What travel expenses can I claim as a director?

What travel expenses can you claim as a director?

Business travel between different work appointments

Travel expenses are allowed if these are incurred in the performance of the duties of the employment, for instance during the working day when the travel is required to the client’s premises. Typical examples are a commercial traveller or a service engineer who moves from place to place during the day carrying out repairs to appliances at clients’ premises.

An example is given by HMRC:
“Tony is a service engineer working for a company that services and maintains white goods for the commercial sector. He visits up to 10 customers each day throughout the UK. He has no normal workplace and is emailed his job list each evening for the following day. Travel is an integral part of his job and he carries out the duties of his employment at each customer’s premises. Tax relief is available for the cost of all Tony’s business travel, including from his home to his first appointment and from his last appointment to his home.”
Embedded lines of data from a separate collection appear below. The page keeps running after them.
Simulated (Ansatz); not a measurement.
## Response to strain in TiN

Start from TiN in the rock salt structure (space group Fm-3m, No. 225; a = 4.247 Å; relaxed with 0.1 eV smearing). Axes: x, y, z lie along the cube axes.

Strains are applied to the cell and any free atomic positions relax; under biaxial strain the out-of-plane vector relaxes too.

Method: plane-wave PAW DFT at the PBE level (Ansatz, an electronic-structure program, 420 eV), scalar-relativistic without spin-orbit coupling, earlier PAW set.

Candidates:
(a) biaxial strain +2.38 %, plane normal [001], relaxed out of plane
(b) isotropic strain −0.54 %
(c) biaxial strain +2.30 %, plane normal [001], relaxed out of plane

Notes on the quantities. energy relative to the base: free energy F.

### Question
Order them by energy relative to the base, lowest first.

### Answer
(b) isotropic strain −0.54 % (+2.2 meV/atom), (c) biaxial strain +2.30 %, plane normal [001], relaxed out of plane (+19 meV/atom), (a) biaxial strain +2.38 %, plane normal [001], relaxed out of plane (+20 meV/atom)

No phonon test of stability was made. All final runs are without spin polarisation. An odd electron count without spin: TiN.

Business travel between different business activities

A deduction is allowed for travel expenses if the expenses are incurred in the employee’s necessary attendance at any place in the performance of the duties of the employment, sometimes also referred to as travel ‘on the job’.  The most common example is travel between one workplace and another in connection with a single employment.

An example is given by HMRC:
“Amanda is a senior manager in a sales consultancy company. She manages teams in offices in Leicester and Nottingham and is regularly required to travel between the two. Tax relief is available for the full cost of the travel between the 2 workplaces because it is undertaken in the performance of Amanda’s duties. No relief is available for travel from her home to the offices or her return home from the offices as this is ordinary commuting.”

Business travel between different places of work

A place of work has various characteristics such as company’s business address or registered office address are based there, the employee’s base is there, substantial fee-earning activities are performed there, administration and billing of the company are based there.

For a home to be considered a place of work – an employee needs to work there out of lack of choice, meaning there is no alternative place of work where their duties could be performed.

Worth noting is that there is no relief for travelling between two workplaces of different employments unless:

  • the employments are with more than one company in the same group (at least 51% owned)
  • the employments are with two UK companies, the individual is employed as a director of one of them and this is because the other company has a financial interest in that company
  • at least one of the employments is performed wholly or partly overseas

And what travel expenses you cannot claim…?

disallowed travel expenses - accountalitics

Ordinary commuting

Ordinary commuting is ‘travel’ between the employee’s home and a ‘permanent workplace’, or a place that is not a workplace (eg a hotel or someone else’s home) and a ‘permanent workplace’.

HMRC’s guidance says that to get tax relief for business travel, the employee must be able to show that the attendance at the particular place was necessary for the performance of the duties of that employment and was not just a matter of personal convenience. An ordinary commuting journey cannot be turned into a business journey by requiring an employee to stop off on the way to carry out business tasks such as making phone calls.

Travel ‘to’ or ‘from’ the permanent place of work

‘Permanent workplace’ is a place the employee regularly attends in the performance of his duties of employment, and not a ‘temporary workplace’. If the employee spends 40% or more of their working time at the workplace and they are seconded there for more than 24 months, this would be a permanent workplace from the beginning of the secondment and, therefore, the travel costs would not be allowed. If the secondment is intended to last less than 24 months then the workplace would be temporary, and hence, the travel costs would be allowed.

Travel ‘to’ or ‘from’ the place NOT related with work or business.

No tax relief is available for travel that is made for private rather than for work purposes, even if that travel is to or from a workplace which, in other circumstances, would be a temporary workplace, for instance, if the regional manager for a chain of recruitment agencies, Gina has to visit different offices on a regular basis, she gets tax relief for her travel. However, if Gina travels invited to the Christmas parties held at these offices, she cannot get tax relief for this travel because it is not for work purposes.

What about non-executive directors and their travel expenses?

Non-executive directors are regarded as office holders, which means that the same rules relating to travel expenses apply to them as to employees generally. In determining whether tax relief is available for the costs of a particular journey, consideration must be given to whether the workplace being travelled to is a temporary or permanent workplace.

An example is given by HMRC:
“Dinesh is a non-executive director for a large banking group. The main duty of his role is to attend monthly board meetings which he travels to directly from his home. The board meetings are all held at the banking groups headquarters in London. As all or almost all of the time that Dinesh spends working for that employer is spent at a single workplace it is a permanent workplace and no relief for his travel expenses is due”.